Can I File a Workers Compensation Claim If I Am Injured at A Company Picnics or Company Party?

Can I File a Workers Compensation Claim If I Am Injured at A Company Picnics or Company Party?

The answer to this question is that it depends, but more often than not the answer is yes.

The Maryland courts rely on 5 key factors. Sica v. Retail Credit Co. 245 Md. 606, 227 A.2d 33 (1967), The five factors are: (1) The customary nature of the activity, (2) The employer’s encouragement or subsidization of the activity, (3) The extent to which the employer managed or directed the recreational enterprise, (4) The presence of substantial pressure or actual compulsion upon the employee to attend and participate, (5) The fact that the employer expects or receives a benefit from the employee’s participation in the activity., whether by way of improved employer-employee relationships . …through greater efficiency in the performance of the employee’s duties.”

In Sica, an employee was seriously injured when he dove into shallow water at his employer’s annual picnic. The picnic, as well as the employees’ Christmas party, were described in Sica’s pre-employment interview as fringe benefits of his employment. The picnic was organized by a committee of employees with the authorization of the employer’s managers.  The cost of the picnic was paid for by the employer, and employees were urged by the employer to attend, although attendance was not compulsory. The Court held that the third factor in the Larson Rule had been proven, because the “employer derived substantial direct benefit from the [picnic] activity beyond the intangible value of improvement in employee health and morale common to all kinds of recreation and social life,” thus the employee won.

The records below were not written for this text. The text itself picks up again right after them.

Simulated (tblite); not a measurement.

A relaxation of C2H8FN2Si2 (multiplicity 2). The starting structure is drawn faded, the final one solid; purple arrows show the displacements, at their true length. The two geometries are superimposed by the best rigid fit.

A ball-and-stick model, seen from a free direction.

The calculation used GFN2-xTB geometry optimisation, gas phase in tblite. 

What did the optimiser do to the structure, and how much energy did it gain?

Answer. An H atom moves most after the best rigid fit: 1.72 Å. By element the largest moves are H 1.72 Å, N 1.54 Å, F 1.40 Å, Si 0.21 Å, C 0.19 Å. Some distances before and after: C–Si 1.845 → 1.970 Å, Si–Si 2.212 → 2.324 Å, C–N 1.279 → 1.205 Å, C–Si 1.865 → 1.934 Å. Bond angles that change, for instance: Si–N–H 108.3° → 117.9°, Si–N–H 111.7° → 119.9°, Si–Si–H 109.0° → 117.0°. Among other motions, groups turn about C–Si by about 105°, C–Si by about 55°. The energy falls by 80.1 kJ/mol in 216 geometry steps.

In Coats & Clark’s Sales Corp. v. Stewart, 39 Md. App. 10, 383 A.2d 67 (1978), the Court of Special Appeals considered whether an employee’s (Stewart’s) injuries, sustained on a trip to the grocery store to purchase food for a baby sitter “arose out of and in the course of his employment.” Id. at 14. The babysitter was needed so that Stewart and his wife could attend a dinner party to honor two employees with whom Stewart worked. Stewart was to present a gift to one of the honored employees at the dinner party. Id. The party, scheduled to begin at 6:00 p.m., was to be held at a co-employee’s home, and was paid for by the employer. Id. At 5:00 p.m., while driving an automobile provided by his employer, Stewart was fatally injured in an accident. The Court of Special Appeals held: “In our view, the task of obtaining food for a baby sitter is a reasonable and necessary incident to obtaining a baby sitter’s services.

Because that task would not have been undertaken except for the obligation of employment.” Id. The court explained that the task of transporting the babysitter, is an integral component of an employee’s attendance at a work-related social event. They held that an employee’s self-contained trip to obtain food for a baby sitter needed to enable him to attend a work-related social event is a special errand or mission. Therefore, an employee’s injury sustained during such a trip is one sustained in the course of his employment and is compensable.